City guide

The Museum of Fine Arts closes for renovations, to reopen in 2018

Photo : Balkányi László - WLB
The Museum of Fine Arts closes for renovations, to reopen in 2018

Although the museum, built at the turn of the century, attracts a growing number of visitors each year and plays a central role in the cultural scene of Budapest, many-a-year has passed since its last renovation. As part of the massive reconstruction starting next week, the entire technical framework of the building will be renewed, as well as the Roman Hall, which has been dilapidating since WWII. The greatly renewed museum will reopen in 2018.

The renovation
The Museum of Fine Arts will close its doors along with the popular Rembrandt exhibition on 15 February, to reopen in all its glory after a 3-year renovation.
The most important goal of the renovation works is to renew the dilapidated Roman Hall, which has been functioning as a storage since WWII. The rebirth of this magnificent hall decorated with murals will include thorough art conservation works.
Photo: László Balkányi / We Love Balaton
The majority of the works of art stored here are already packed up into sturdy wooden crates, and the restorers have already begun working on the blackened, dust-covered walls. The space itself resembles a church with its naves, frescos, and the copy of the gates of the Freiburg’s cathedral.
Photo: László Balkányi / We Love Balaton
The reconstruction of the nearby National Centre for Museum Conservation and Storage in Szabolcs Street (courtesy of the Liget Budapest project) will also make it easier for the Museum of Fine Arts to store and restore artwork.

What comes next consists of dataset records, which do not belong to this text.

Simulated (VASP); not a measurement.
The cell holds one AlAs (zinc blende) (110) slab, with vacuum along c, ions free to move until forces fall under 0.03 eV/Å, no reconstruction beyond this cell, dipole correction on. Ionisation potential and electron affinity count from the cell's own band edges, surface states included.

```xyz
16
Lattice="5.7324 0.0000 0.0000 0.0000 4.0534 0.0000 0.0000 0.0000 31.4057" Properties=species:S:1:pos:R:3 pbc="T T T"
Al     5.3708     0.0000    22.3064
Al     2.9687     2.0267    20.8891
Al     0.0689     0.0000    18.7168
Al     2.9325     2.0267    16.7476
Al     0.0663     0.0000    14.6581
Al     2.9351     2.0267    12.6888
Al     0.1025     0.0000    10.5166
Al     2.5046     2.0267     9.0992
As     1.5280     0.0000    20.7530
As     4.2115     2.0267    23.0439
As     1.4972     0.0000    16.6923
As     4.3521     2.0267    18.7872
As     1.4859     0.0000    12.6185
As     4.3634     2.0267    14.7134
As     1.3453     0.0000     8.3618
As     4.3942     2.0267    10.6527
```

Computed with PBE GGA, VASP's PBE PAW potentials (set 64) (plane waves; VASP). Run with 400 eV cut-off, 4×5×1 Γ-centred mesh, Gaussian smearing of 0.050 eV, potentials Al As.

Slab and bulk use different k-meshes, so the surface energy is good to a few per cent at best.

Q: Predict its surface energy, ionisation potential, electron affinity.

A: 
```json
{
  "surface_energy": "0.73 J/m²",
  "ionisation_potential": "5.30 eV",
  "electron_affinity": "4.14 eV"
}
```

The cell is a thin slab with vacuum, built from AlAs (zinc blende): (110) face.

Photo: The new conservation and storage centre (Narmer Architects)

The designs for the renovations were done by an architect experienced in the renovation of museums, namely István Mányi and the Mányi Studio. The building will reopen in 2018; until then the Hungarian National Gallery at the Buda Castle will host an exhibition of the most prestigious pieces of fine art. The completely renewing collection will replace the national/international segregation of artworks with a timeline presentation, so the Museum of Fine Arts will display the artworks pre-dating the mid-19th century, while the New National Gallery – Ludwig Museum will be home to the works created afterwards, as well as contemporary art.
Photo: Mányi Studio
The creators
The decision to found the Museum of Fine Arts was made in 1896, while the construction began four years later in 1900, based on the designs of the winning tender by Albert Schikedanz and Fülöp Ferenc Herczog.
Photo: László Balkányi / We Love Balaton
Schickedanz was born in Biala, Galicia, to an ethnic German family in 1846. After his studies in Karlsruhe and Vienna, he had already started working in Budapest by 1868 with famous Hungarian architect, Miklós Ybl.
Photo: László Balkányi / We Love Balaton
His most important works are all related to Heroes’ Square, in the creation of which he played a central role. He designed the building of the Hall of Art (1895) and the Museum of Fine Arts (1906) together with Herzog, and the Millennial monument (1905), which was sculptured by György Zala. It isn’t commonly known that Heroes’ Square was a park until the late 1930s.
Photo: László Balkányi / We Love Balaton
The museum
The eclectic-neoclassical building, that was opened in presence of Franz Joseph in 1906, exhibits the artwork by the greatest artists of universal art history today. Major parts of the collection were donated to the museum by noble Hungarian families.
Photo: László Balkányi / We Love Balaton
The collection is currently divided into six sections: Egyptian Art, Classical Antiquities, Old Master Painting, Sculpture, Prints and Drawings, and the Department of Art after 1800, while the exhibited artists include geniuses, like Raffaello, Leonardo, Dürer, Peter Breugel Sr., Dürer, Rembrandt, Giorgione, El Greco, Tiziano and Monet.
Photo: László Balkányi / We Love Balaton
A part of the building suffered severe damage in WWII; some of the collection was taken west, while some was expropriated by the Soviet Union. The pieces taken to west were soon recovered, but the pieces looted by the soldiers of the Red Army are still held by Russian museums.
The collection was divided up in 1957, in a manner questioned by the majority of Hungarian art historians. The Hungarian National Gallery founded at this time introduced the works of Hungarian artists without an international context.
Photo: László Balkányi / We Love Balaton
When the museum reopens, the Hungarian National Gallery and the Museum of Fine Arts, under a shared management, will follow the west European practice of exhibiting domestic artists within the context of international art history.
Photo: László Balkányi / We Love Balaton
This weekend, you can say goodbye to the paintings and the sculptures with two large-scale parties, so that they can return in an improved setting 2018. The reopened museum will be organised according to the aforementioned new concept in a beautifully restored building.